Perhaps they’re hearing footsteps – the footsteps of all those teachers who have turned out in recent months to call for better pay and more generous overall support for North Carolina’s public schools.
Perhaps they’re anticipating the footsteps of thousands of teachers, teachers’ family members and teachers’ friends who next year might want to take out their frustrations at the polls.
Whatever their motivation , let’s be glad that key members of our General Assembly seem to be coming around to the conclusion that they really do need to do something about teachers’ lagging pay. However, just what to do and how to finance it remain vexing issues for the legislature’s Republican majority – not easy to square with the GOP’s emphasis on pay for performance and low taxes.
Even if a fair system of merit pay could be devised, perhaps in the form of bonuses for exceptional work, North Carolina still would be faced with base salaries that have dragged average teacher pay down to 46th in the country. Teachers have had to make do with only one raise in the last five years – for 1.2 percent in 2012 – raising understandable concerns about the state’s ability to recruit and retain an adequate teacher corps.
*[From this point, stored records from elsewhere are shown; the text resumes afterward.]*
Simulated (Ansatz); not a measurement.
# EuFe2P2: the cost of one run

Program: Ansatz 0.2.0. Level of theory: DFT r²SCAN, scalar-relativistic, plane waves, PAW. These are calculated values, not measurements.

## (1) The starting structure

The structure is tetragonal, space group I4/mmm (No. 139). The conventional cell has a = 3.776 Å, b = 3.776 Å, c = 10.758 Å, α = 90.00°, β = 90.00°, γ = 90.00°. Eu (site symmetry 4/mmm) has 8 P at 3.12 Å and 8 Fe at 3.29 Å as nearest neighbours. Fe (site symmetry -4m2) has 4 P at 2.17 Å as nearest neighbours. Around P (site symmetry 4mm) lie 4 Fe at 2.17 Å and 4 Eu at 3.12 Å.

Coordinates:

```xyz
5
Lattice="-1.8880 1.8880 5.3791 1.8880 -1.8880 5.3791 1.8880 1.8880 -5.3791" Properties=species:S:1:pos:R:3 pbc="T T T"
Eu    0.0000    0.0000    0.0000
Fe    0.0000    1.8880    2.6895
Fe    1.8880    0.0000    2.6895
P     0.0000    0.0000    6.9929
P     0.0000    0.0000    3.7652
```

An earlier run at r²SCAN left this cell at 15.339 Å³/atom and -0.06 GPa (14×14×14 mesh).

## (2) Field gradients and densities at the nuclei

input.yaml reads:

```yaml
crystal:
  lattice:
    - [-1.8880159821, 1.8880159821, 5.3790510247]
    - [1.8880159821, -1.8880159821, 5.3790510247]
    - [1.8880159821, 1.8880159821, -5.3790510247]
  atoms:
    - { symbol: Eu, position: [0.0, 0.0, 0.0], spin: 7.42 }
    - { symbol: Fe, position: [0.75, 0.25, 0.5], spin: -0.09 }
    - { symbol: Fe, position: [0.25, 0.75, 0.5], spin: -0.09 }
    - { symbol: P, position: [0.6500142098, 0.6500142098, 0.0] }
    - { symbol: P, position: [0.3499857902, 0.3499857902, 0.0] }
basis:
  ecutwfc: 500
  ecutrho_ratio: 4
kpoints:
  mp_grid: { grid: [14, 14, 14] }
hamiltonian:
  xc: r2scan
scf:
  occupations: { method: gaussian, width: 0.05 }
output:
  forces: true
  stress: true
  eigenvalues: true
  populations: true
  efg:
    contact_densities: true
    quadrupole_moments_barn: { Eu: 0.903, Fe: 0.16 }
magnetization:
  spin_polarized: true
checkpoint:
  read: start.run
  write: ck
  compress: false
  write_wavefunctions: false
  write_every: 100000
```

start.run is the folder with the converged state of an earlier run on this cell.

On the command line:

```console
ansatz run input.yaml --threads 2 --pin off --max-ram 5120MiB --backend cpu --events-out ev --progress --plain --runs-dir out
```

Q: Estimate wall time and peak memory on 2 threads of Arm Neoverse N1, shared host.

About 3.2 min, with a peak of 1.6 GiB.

A Thanksgiving Day article in The News & Observer of Raleigh probed the legislative dilemma. For example, a House budget writer, Republican Rep. Bryan Holloway of Stokes County, wants to restore the annual pay boosts formerly given to teachers as they accumulated years of service.
The price tag to reactivate the pay schedule could be as much as $1 billion, and Holloway said any such move would have to be phased in over three to five years. “Cost is a big obstacle,” he acknowledged.
A will and a way?
On the Senate side, one of Holloway’s counterparts, Sen. Jerry Tillman of Archdale, speaks of “a will to do something for our teachers.” He’s keen on raising entry-level pay, now in the range of $30,000. But he also wants to couple teachers’ salaries to student performance, saying “We have to pay for results.” Sounds good, but what about the teacher who, despite his or her skills and best efforts, can’t overcome the challenges presented by students who lack a supportive home environment?
Any move to pay teachers more might be further complicated by pressure to give similar raises to state government’s non-teaching personnel, who also have seen salaries stagnate as the legislature wrestled to balance budgets amid the recession and its aftermath.
But the biggest obstacle would seem to be the conservative doctrine that puts so much stock in the virtues of low taxes. It’s a doctrine that prevails in the Republican-controlled General Assembly, which this year enacted major cuts in the state’s personal and corporate income taxes. It’s one that has been saluted by Gov. Pat McCrory, who signed the scaled-down budget into law.
The cuts are envisioned as an economic development tool that hopefully will mean future revenue gains. Yet while waiting for that ship to come in – if it ever does — the state will forgo more than $500 million in revenue just in the next two years. Finding extra money for public schools, or for other state services caught in the budget squeeze, will be a tall order.
A leading national champion of the low-tax philosophy, the American Legislative Exchange Council, recently put North Carolina in a glowing spotlight that must have felt good to the tax-cutters hereabouts.
ALEC, as the group is known, praised the legislature for what it called “monumental tax reform … that immediately improved the state’s competitiveness and put it on the track for higher economic growth.” In case anyone missed the point, ALEC gushed: “Without question, the reforms are among the most significant tax relief any state has passed in the last decade.”
Here’s the rub: To the extent North Carolina has succeeded in lifting itself out of the kind of hard-scrabble poverty that once was all too common throughout the South, it can credit the investment it made in its educational system.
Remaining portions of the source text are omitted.